Last week, Republicans on the House Transportation & Infrastructure Committee approved their portion of the budget reconciliation bill, which is estimated to save taxpayers upwards of $10 billion. Passage of this proposal is key because it will be rolled into a larger package that will extend the Tax Cuts and Jobs Act and avoid a $4.5 trillion tax hike at the end of the year. Chairman Sam Graves (R-MO) and the entire Committee should be commended for their efforts to advance this critically important part of tax reform.

Of particular interest to taxpayers is the inclusion of a major change to the Highway Trust Fund (HTF), a structurally broken federal program responsible for building and maintaining federal road and transit programs. At present, HTF revenues are generated primarily through user fees on the sale of gas and diesel fuels, currently levied at 18.4 cents per gallon for gas and 24.4 cents per gallon for diesel fuel. In 2022, taxes on those fuels together generated about $40 billion in revenue, according to the Congressional Budget Office.

However, as gas tax revenues continue to decline due to factors like increased vehicle fuel efficiency and electric vehicles, so does funding for the HTF, which is forecasted to become completely exhausted by 2028 and run a cumulative shortfall of $241 billion by 2033. Consistently higher spending levels have also contributed to the bleak financial picture of the trust fund.

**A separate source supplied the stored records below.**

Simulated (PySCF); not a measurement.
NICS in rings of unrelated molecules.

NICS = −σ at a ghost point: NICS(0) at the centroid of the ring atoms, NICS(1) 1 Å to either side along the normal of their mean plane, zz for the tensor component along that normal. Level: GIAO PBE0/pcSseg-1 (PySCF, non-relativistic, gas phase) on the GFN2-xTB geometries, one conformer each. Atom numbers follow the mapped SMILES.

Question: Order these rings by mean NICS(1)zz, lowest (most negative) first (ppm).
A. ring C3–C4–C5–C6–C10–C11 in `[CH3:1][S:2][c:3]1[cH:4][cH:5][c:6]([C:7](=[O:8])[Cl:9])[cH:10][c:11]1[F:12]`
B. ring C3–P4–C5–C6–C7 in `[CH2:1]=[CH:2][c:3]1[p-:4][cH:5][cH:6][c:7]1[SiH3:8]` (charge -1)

As Chairman Graves noted at his April 30 markup, “the system for funding our federal surface transportation program is broken.” He’s right—and thankfully the Committee is beginning to tackle the problem by requiring electric vehicles (EVs) to contribute to the program similarly to how cars with internal combustion engines already do. Under the proposal, EVs and hybrid vehicles would be subject to a new $250 and $100 fee, respectively. Together, this would generate about $38 billion over the ten year budget window.

There is a strong case to be made for EVs and hybrid vehicles contributing to the HTF. Since EVs do not use gasoline, drivers can avoid the gas tax entirely. EV drivers use roads but do not have to pay into the fund that repairs the wear and tear on those same roads. It’s a good deal for EV owners, but not for the rest of taxpayers and drivers who pay into the HTF.

To be clear, a flat fee on EVs and hybrids is not an ideal policy, but it is a step in the right direction toward fairness in the HTF. Rather than pairing the gas tax with EV fees, Congress should replace it all with vehicle miles traveled (VMT) taxes instead, using actual miles driven as the metric for the user fee instead of gas consumed. In practice, there would be no difference between a car that runs on gasoline, electricity, or a mix of both. No matter which type of vehicle a driver prefers, he would pay the same rate as any other passenger vehicle.

A better surface transportation funding system exists, but for the time being, the solutions approved by the House Transportation & Infrastructure Committee are a solid step in the right direction. It’s sound policy and will ultimately help advance much needed tax relief.